Funds in Europe are increasingly calling on their traditional subscription finance lenders for the purpose of providing credit lines to management and executives of the fund. In one form or another, these facilities have existed in the market for some time, but an increase in the size, number and lenders willing to make these facilities available is leading to an increased focus on their (often quite technical) requirements.

Although the structure used to implement executive facilities can vary, their purpose tends to primarily be financing capital calls made against the executives in their capacity as LPs in co-invest funds.

In general terms, these facilities provide financing for the payment of subscription amounts owed by the executives and are supported by security granted by the executives over their entitlement to receive distributions from the fund, often requiring these distributions to be paid directly into a secured account. 

Depending on the timing and size of expected distributions, the security package may be enhanced by the executives providing additional collateral (in the form of cash or eligible securities) and, in some circumstances, other fund entities (such as the manager or GP) may be asked to provide security over that entity’s entitlement to management or GP fees. 

Each borrower will generally be subject to financial covenants – for example, where collateral over cash or securities is granted the executive may be required to ensure compliance with LTV coverage requirements.
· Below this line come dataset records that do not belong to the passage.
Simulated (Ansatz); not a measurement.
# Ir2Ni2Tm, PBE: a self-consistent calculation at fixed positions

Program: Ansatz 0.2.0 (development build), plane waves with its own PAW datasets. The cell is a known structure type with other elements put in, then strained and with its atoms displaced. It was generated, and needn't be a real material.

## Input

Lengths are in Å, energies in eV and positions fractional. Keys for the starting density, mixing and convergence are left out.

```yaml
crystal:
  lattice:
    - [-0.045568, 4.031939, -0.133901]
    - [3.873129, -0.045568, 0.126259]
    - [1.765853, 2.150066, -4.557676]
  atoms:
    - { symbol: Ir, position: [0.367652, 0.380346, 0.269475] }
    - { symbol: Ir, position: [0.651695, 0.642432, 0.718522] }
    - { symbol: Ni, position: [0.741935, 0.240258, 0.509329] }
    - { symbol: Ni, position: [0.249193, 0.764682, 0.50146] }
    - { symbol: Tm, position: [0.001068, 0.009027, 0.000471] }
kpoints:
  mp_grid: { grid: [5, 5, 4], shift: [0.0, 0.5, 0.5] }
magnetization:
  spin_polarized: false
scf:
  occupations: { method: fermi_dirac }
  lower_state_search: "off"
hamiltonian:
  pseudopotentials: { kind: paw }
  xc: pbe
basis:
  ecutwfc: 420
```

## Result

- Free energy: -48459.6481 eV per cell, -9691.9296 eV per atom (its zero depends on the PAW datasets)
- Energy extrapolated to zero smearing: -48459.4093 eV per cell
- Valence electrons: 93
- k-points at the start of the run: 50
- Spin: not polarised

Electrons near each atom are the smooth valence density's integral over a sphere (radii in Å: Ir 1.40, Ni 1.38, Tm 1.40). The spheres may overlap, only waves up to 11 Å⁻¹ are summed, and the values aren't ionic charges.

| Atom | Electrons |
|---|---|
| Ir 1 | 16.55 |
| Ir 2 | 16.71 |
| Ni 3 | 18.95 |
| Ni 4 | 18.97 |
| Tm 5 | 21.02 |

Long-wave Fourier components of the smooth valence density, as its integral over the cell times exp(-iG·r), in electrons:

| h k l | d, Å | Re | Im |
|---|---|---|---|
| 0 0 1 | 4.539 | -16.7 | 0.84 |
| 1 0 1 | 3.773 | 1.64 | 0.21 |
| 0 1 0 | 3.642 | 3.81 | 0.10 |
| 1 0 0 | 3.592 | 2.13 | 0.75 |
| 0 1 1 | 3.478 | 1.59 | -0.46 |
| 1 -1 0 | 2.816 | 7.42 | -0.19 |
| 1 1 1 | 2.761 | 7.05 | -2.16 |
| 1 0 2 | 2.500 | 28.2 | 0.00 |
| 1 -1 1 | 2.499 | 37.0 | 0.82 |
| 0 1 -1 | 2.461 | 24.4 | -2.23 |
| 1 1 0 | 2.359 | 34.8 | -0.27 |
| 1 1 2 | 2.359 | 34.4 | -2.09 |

The facility may be made available directly to the executives (with security being granted by the executive to the security agent (or lender, where the facility is bilateral)). In other cases, the lender may extend credit to a fund vehicle (often an SPV or limited purpose entity) that then on-lends the proceeds to the executives. In this case, a typical structure would require the executive to grant security to the SPV lender and the SPV lender, in turn, to grant security over its rights under that security to the security agent – effectively creating an upward "cascade."

As the loan is being made to an individual, there are some key considerations and due diligence matters that need to be resolved to ensure the facility is enforceable and that the making of the loans does not result in a breach of law. As you might expect, the covenants, representations and events of default also need to be tailored so as to be applicable to individuals rather than funds or corporates, and consideration will need to be given to executive departure provisions in the LPA – particularly in a "bad leaver" scenario.

In terms of due diligence, a primary concern is the application of consumer credit legislation to the facility, and an analysis of the relevant consumer credit legislation will require an understanding of the borrower and lender location as well as the location of any assets (such as accounts) that are subject to security (as well as any other factors that create a nexus to consumer credit legislation in a particular jurisdiction). It is unusual for a borrower, lender, the collateral and governing law of a facility to all be in the same jurisdiction, and so it may be necessary to consider the consumer credit requirements of more than one jurisdiction in connection with any one borrower or loan. 

The consequences of failure to comply with consumer credit legislation vary across the jurisdictions and, for example, breach of the consumer credit requirements may result in the loan and/or security being unenforceable and/or a lender being subject to regulatory or criminal sanction. In some jurisdictions (particularly those regarded as "offshore" jurisdictions in the fund finance market), it may be that there is very limited consumer credit regulation (e.g., Jersey and Guernsey) or that the regime is more permissive than in "onshore" jurisdictions (for example, in our experience, the Luxembourg regime is easier to navigate in the context of these types of facilities than the regime in the UK). However, as mentioned above, the laws of more than one jurisdiction may be applicable to a loan to a borrower.

Structuring the facility as a loan to an SPV (with the SPV on-lending to the individuals) so as to avoid making a loan to an individual does not necessarily remove the need to consider consumer credit legislation as that SPV may, as lender, be subject to consumer credit requirements. Therefore, although it may reduce the risk of regulatory or criminal sanction for the bank lender to the SPV, it does not solve potential unenforceability issues in respect of the loan and security between the SPV and the individual (over which the bank lender would ordinarily look to take cascading security as described above). In this context, lenders should also be mindful of aiding and abetting offences. 

Another consideration is the application privacy legislation to the transaction. GDPR can be relevant depending on the nature of the information provided by the individuals (particularly in security documents which may contain address, passport numbers, email and account information) and its anticipated use. It may be necessary for the fund and/or the lender to obtain GDPR consents from the individual borrowers.

In most cases, it is possible to structure the facility so that it is compliant with privacy and consumer credit legislation. Looking back at the last 12 months we have structured transactions for executives in jurisdictions across Europe, including Jersey, Guernsey, Luxembourg, Germany, Poland and the UK, as well as North America, and have seen, for example, reliance on high net worth exceptions and loans being exempt for being in excess of a certain amount. It is also possible that lenders (or affiliates) may have appropriate permissions in place to make consumer loans available. 

Available exemptions may require third-party involvement (such as a third-party verification of high net worth status or there may be a requirement that individuals receive independent legal advice). These requirements can add to cost and may also lead to delays in implementing the transaction and so identifying the relevant consumer credit and privacy laws and identifying a structure that complies with these requirements as soon as possible in the life of a transaction is key.